As to Petitioners' fourth allegation, both Petitioners' and Respondent's experts agreed that the fair market value of the assets was substantially the same throughout all of the years in question. As stated elsewhere in this opinion, the Referee properly found that the fair market value of the assets was $108,000.00 and it necessarily and logically follows that this would be the correct fair market value on January 1st of each year in question, and that there is sufficient evidence to support such a finding.
Finally, Petitioners complain that even though the taxing authorities' valuations were high, the evidence did not establish that they were grossly excessive. Under Texas law, which governs here, the Trustee had to establish that the assessed valuation of the property was grossly excessive in order to have the valuation set aside. See City of Amarillo v. Eakens, supra, 399 F.2d at p. 544.
In Corrigan Properties, Inc. v. City of West University Place, 430 S.W.2d 917 (Tex.Civ.App. Houston (1st Dist.) 1968, no writ), the Court of Civil Appeals reviewed several cases in which the difference between assessed value and market value caused assessments to be held "grossly excessive" as a matter of law.

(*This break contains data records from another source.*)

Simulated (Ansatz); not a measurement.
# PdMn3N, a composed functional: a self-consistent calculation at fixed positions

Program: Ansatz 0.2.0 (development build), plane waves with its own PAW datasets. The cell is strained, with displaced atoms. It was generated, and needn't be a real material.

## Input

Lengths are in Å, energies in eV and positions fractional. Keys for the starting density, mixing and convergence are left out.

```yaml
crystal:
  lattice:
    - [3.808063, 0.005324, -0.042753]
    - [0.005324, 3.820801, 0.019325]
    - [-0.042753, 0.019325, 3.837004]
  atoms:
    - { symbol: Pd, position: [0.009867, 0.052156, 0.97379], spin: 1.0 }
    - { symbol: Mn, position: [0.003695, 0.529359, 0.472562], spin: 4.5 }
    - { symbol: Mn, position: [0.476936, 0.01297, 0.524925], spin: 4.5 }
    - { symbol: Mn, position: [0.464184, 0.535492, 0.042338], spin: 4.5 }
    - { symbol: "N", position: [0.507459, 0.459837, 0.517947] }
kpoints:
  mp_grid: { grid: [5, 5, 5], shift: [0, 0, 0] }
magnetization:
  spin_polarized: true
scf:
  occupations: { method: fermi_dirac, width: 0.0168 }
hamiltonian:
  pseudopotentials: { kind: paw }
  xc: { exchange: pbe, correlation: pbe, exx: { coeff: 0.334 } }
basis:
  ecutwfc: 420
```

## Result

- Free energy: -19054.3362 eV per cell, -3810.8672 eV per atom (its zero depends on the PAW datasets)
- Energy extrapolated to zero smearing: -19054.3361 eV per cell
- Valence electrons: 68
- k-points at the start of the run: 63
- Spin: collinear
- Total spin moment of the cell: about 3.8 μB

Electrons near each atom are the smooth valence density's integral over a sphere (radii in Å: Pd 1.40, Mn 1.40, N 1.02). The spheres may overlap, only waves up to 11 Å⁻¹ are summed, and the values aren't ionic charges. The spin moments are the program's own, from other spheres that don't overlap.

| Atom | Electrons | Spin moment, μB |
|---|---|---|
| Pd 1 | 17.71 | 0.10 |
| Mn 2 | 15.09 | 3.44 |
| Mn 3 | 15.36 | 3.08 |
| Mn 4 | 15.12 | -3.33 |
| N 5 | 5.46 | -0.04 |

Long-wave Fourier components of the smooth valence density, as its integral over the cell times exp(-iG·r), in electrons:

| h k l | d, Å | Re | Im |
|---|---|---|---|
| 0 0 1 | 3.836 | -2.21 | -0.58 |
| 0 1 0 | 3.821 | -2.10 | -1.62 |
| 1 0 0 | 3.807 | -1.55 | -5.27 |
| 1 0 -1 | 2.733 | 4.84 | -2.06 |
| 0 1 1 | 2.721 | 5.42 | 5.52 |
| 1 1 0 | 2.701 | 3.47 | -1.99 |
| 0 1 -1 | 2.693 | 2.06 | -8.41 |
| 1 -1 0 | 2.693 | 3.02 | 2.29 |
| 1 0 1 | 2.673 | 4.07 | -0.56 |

In one case cited there, City of Sweetwater v. Biard Development Co., 203 S.W. 801 (Tex.Civ.App. El Paso 1918, no writ), the market value was 74.99% of the assessed value, but the El Paso Court held the assessment to be grossly excessive and set it aside. Other cases set aside valuations where the fair market value was 66.4% of the assessed value, see Johnson v. Holland, 17 Tex.Civ. App. 210, 43 S.W. 71 (1897, writ ref'd.), or where it ranged from 65.8% to 69.4% of the assessed value; see Corrigan Properties, supra, 430 S.W.2d at p. 921.
Here the Referee determined that the value of the property was $108,000.00 and the minimum value placed by the taxing authorities was $234,405.00, i. e. the true value was approximately 46% of the value assessed by these taxing units. Under these decisions, clearly these valuations were grossly excessive and the Referee was justified in setting them aside.
Thus having reviewed the record from below and having determined that the Referee's determination of the true market value of the property is in accord with the weight of the evidence, that he had jurisdiction to determine the amount of taxes properly due, and that the assessed valuations were grossly excessive as a matter of law, the Referee's Determination of Taxes Properly Due and Order are affirmed and the Trustee is ordered to pay the taxes due Petitioners based upon the values of the property as found by the Referee and the claims based on the Petitioners' assessed valuations are denied.
This opinion shall constitute the Findings of Fact and Conclusions of Law herein.